How to Talk to Your Boss When You’re Underperforming (via Harvard Business Review)

  1. Reflect on whether this is a one-off issue or a trend
  2. Prepare for how your boss will respond to your conversation
  3. Don’t talk around the problem; get to the point and talk about solutions instead of blame
  4. Ask for advice from your boss
  5. Schedule a longer-term conversation if you think your underperformance is part of a larger problem (could even be a job fit issue)

Communication

The Greatest Sales Deck I’ve Ever Seen (via The Software Mentor)

  1. Name the change that’s happening in the world
  2. Point out that there will be winners and losers
  3. Tease the promised land (it’s not about your tech, it’s about what life is like with your tech existing)
  4. Introduce features as a means to get to the promised land
  5. Present evidence that you can make the story come true

When a Leader Is Causing Conflict, Start by Asking Why (via Harvard Business Review)

“Tolerating destructive behavior will send the signal that it’s ok to mistreat others as long as you get results.” 1) manage your assumptions and judgments — is this person really a jerk, or is there some other issue? 2) look for exceptions in patterns — is he this way with everyone? 3) have a broad repertoire of solutions — not every situation requires a hammer.
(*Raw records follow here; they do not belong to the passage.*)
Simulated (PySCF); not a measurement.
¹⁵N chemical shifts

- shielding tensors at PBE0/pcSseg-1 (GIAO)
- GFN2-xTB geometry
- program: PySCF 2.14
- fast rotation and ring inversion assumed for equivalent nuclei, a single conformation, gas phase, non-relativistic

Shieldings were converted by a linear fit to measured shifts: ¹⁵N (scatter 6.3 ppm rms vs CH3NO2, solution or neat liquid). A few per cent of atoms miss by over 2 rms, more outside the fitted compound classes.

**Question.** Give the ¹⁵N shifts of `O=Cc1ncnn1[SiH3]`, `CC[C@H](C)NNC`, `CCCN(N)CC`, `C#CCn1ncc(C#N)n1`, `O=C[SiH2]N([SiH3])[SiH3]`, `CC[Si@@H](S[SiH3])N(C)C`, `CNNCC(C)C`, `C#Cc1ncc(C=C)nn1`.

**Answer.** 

Research: When Overconfidence Is an Asset, and When It’s a Liability (via Harvard Business Review)

There are two common ways for someone to express confidence: verbal (stating probabilities, making predictions) and non-verbal (body language, tone of voice). This article describes several studies where the researchers tried to determine which type cost the overconfident person some credibility. Non-verbal overconfidence is less likely to cost you because it’s harder to hold people accountable when they express confidence in non-verbal ways.

How to 10x Your Own Productivity as a Manager through Writing (via Software Lead Weekly)

“Managing a team is all about communication.” I agree 100%. This post makes some sound arguments about how improving your writing skills can help you communicate your mission, hold people accountable (meeting notes help here), and help you think about different levels of audiences. It would be nice if the author cited more support examples other than Jeff Bezos, though.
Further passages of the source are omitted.